I was going to do a blog on this but I’ve got man flu and I thought that the letter spoke for itself!
RichardRt Hon Danny Alexander, Chief Secretary to the Treasury, Treasury, Whitehall, London SW1
27th September 2010
Last week at the Lib Dem Conference we discussed twice the potential for localisation of benefits. At the first of these, with Lib Dem Council Leaders, it was clear that this option was universally endorsed by the Party. At the second of these, a visit to a coalition of the willing looking at public sector delivery in North Liverpool with Norman Lamb, it was clear that a wide variety of public sector players supported this.
Put simply benefits payments are one of the three biggest wastes of public sector money. I know from many years experience that the vast majority of people in receipt of a range of benefits want to work. Even many who are incapacitated want to do something both for society and for themselves as work does provide a physical and mental challenge.
Instead we have designed rules and regulations designed to keep people inactive. In regeneration areas benefit spending often tops all other local public spending put together. It produces no results and often inhibits individual enterprise.
I want to suggest three things which would enable us rapidly to get enhanced value for money for the benefits that we spend:
Firstly, put the administration of all benefits into the hands of local councils. Together we maintain a vast number of one stop shops in the heart of our communities from which we already deliver housing and council tax benefit. Most of our councils are now high performers and could deal with all benefits in one place at one time. This would have two effects:
- It would reduce worklessness by reducing the fear of benefit traps. For many the rules are too complicated that they will not risk getting low paid part time jobs even though they could progress to better jobs because it takes so long to get back into the system if they fail.
- It would cuts costs. By providing a ‘Total Place’ solution for benefits we could cut out many costs of administration and employment.
This localisation could lead to the second major step:
Secondly, localise decision making about benefit levels; how they are paid and who receives them to local councils. In that way we would be able to use money effectively by applying appropriate levels to people and linking benefit packages to training and regeneration resources. This will get people back into temporary work in the short term but re-energise communities in the long term.

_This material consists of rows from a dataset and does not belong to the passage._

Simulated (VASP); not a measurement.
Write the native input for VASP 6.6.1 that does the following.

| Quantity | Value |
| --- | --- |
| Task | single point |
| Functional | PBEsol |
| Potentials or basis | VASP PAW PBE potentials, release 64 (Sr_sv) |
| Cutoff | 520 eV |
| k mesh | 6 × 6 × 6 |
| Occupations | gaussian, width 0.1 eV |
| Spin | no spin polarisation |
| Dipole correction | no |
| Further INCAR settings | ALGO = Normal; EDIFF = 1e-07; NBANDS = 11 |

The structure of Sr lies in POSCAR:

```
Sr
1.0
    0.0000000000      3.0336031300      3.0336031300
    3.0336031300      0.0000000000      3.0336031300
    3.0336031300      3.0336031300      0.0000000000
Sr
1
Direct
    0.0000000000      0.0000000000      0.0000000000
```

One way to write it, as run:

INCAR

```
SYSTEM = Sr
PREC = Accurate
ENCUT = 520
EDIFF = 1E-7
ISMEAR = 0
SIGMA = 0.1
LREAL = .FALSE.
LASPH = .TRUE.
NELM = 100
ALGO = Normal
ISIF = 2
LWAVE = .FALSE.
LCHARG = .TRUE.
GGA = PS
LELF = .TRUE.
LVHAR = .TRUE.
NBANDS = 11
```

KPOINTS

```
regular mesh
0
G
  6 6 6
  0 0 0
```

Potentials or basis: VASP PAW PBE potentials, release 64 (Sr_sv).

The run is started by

Thirdly, let us get some real ‘welfare to work’ pilots going. These have been tried before but failed because Whitehall and the structure were not prepared to let go. Ease the rules so a number of pilots can get local activity going whilst government gets the two big items above sorted out. Do that that and we can get some people in benefits in some areas of Liverpool and other places working quickly by providing a ‘work premium’ in addition to benefits already received.
At the end of the day there are many jobs that need to be done in the community and many people with the time and skills to do them. Paying people to do nothing as we have done year after year is almost a criminal waste of money.
I am copying this to Norman Lamb and will raise the idea at a meeting with Nick Clegg on Wednesday. I am also copying this to appropriate Ministers.